A while back I posted a piece on the question, "If all that is permitted to you in this life is to truly know God, is that enough?" The question came out of watching the movie The Diving Bell and the Butterfly."I have struggled mightily with the question since.
I would like to say, of course, that knowing God is central in my life and there is nothing to compare with it. Of course my answer would be yes. But I had trouble saying it without feeling like I wasn't really being honest.
And yet, the longing of my heart is to truly know God and to serve him. What's the problem?
I think I know. After weeks of agonizing wrestling with this matter, I think I gained some resolution this morning while in deep spiritual reflection, sitting in a restaurant, munching on a bagel. If all that is permitted to me in this life is to know God, would it be enough? Yes.

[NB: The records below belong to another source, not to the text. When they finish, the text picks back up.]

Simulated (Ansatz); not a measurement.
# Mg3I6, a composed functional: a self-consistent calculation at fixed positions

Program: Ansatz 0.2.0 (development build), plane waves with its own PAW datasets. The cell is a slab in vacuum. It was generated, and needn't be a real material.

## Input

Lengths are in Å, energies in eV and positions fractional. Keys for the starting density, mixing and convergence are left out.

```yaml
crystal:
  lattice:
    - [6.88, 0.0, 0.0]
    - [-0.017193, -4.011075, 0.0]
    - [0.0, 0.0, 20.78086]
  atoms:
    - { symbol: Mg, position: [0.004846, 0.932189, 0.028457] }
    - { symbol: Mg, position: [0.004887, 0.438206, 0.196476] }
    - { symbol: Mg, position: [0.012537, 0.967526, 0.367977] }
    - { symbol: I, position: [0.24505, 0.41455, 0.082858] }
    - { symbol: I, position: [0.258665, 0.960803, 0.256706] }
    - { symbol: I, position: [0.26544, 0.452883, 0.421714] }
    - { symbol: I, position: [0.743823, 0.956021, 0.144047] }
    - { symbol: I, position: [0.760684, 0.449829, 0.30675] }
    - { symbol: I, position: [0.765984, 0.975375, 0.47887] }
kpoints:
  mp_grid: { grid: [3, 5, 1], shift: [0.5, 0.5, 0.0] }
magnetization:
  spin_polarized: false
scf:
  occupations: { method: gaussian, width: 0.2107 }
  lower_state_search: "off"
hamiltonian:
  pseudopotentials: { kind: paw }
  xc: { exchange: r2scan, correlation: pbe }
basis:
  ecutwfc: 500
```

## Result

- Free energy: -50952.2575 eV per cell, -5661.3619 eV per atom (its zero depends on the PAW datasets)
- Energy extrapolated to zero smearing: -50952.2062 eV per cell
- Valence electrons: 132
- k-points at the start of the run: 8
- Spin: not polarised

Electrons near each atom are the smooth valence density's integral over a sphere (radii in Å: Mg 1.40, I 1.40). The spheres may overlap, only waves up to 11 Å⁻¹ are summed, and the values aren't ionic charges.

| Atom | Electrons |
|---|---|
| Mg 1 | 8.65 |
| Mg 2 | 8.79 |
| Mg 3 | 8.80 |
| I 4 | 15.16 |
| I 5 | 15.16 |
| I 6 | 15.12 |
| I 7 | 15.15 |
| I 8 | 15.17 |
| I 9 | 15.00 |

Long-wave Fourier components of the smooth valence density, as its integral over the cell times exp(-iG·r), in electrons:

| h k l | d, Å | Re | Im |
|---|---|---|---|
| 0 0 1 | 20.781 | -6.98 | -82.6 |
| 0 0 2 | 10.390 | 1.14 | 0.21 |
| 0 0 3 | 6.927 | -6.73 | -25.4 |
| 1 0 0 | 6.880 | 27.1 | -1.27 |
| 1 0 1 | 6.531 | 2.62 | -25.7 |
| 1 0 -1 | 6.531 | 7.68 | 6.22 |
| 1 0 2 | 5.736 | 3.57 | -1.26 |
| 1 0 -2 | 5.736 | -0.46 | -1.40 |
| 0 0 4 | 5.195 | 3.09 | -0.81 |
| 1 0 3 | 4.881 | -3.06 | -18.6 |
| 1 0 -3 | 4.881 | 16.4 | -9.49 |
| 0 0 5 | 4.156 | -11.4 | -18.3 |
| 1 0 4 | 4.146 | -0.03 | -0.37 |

If that's "all that is permitted," it would have to be enough, wouldn't it? If there were nothing else I could do, how could I say it was not enough?
But it doesn't appear that, at least for me, knowing him is all that's permitted. Or expected. And that's the problem. I believe that God created me for more, that he intended that out of my knowing him, other things should and would happen. And in that case, knowing him is not in itself enough.
God has invested a good deal in me. Every person who has ever lived can - and must - say the same. In my case, that involves some talents, a good deal of education, years of mentoring, and a lot more. And let's not forget the foundation of it all: Jesus.
So I have abilities and resources that I believe God wants me to use to his glory. And I want use them to make a difference in lives and, in some small way, the world, in a way that honors God.
To do that effectively, I need to function out of a conversational relationship with God. I can't do anything of consequence in my own strength. So knowing him is fundamentally important.
So, given all that, I have to say if all that were permitted me was to know God, yes, it would be enough. But here's the thing: That's not all that has been - or apparently is now - permitted me, and so I'm not satisfied with only knowing him.
There is still the matter of stewardship of what He has given me. There is still an appalling shortage of workers for the harvest. There is still a vast amount left to do. And I want to be a part of doing it.
And that's how I see it. Today, at least.